The decision to stay put following four consecutive months of price hikes came as the firm took customers’ inventory write-down expenses into account, the nation’s largest steelmaker said in a statement.
China Steel said that in the second quarter, it would only raise prices of steel plates used in vessels, and A36 and SS400 steel plates used in structural applications by NT$300 (US$9.5) per tonne, leaving the rest unchanged.
Rolls of steel stacked inside the China Steel Corp factory in Kaohsiung are pictured on Aug. 26, 2016. The steelmaker yesterday said it would keep domestic steel prices unchanged for deliveries next month, following four consecutive months of price hikes, to comply with changes in international markets and customer needs.
Photo: Tyrone Siu, Reuters
The firm reached the decision after considering several factors, including domestic downstream customers’ actual demand and order-taking schedule, and the steel market’s tepid recovery and confidence toward the economic outlook, it said.
China Steel expects steel demand to pick up after May and believes that potential US interest rate cuts starting from June would be a shot in the arm for the industry, it said.
“Cutting interest rates will promote investment, drive consumption and refresh the economy. It will be helpful for the real-estate market, and machinery equipment and vehicle sales, and it will also drive the demand for steel,” China Steel said.

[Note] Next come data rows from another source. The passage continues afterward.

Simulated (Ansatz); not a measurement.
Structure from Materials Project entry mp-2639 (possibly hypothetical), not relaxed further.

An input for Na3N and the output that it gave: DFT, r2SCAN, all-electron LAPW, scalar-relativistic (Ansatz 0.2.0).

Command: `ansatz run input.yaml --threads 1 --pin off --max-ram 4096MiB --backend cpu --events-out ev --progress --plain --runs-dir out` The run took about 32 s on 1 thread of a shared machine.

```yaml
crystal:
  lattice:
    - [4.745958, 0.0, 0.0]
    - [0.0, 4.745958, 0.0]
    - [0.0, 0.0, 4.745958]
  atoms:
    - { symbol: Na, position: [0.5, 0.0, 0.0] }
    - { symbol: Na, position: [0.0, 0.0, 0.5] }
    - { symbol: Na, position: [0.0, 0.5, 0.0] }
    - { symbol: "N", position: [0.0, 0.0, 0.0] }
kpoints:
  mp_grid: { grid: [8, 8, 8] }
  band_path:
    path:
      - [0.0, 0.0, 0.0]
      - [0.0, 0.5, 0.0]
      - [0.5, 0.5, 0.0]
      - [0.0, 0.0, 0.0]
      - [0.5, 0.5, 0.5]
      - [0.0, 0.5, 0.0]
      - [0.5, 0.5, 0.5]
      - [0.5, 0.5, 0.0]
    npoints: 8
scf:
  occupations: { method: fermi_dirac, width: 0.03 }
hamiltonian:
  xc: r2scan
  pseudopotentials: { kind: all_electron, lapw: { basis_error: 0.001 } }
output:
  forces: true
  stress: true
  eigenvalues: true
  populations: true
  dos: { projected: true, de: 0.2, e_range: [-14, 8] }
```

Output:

The firm said the overall steel market remains stable in terms of supply-demand dynamics and is expected to show sequential improvement in the coming quarters.
On the other hand, global steel prices are expected to rise in the second quarter following consolidation in the first quarter, China Steel said.
Prices have shown signs of a turnaround, the firm said, citing announcements by US steelmakers Cleveland-Cliffs Inc and Nucor Corp on Thursday last week to raise hot-rolled steel prices by US$28 to US$44 per tonne, along with the 10th consecutive price increase next month for high-carbon hot-rolled steel coils by China’s Baowu Steel Group Ltd ().
China Steel on Monday reported that consolidated revenue in the first two months of this year increased 5.91 percent year-on-year to NT$60.89 billion.
Shipments reached 1.93 million tonnes in the first two months, the company said, adding that it expects 2.7 million to 2.8 million tonnes of shipments in the first quarter and an even higher amount in the second quarter as the industry enters a peak season.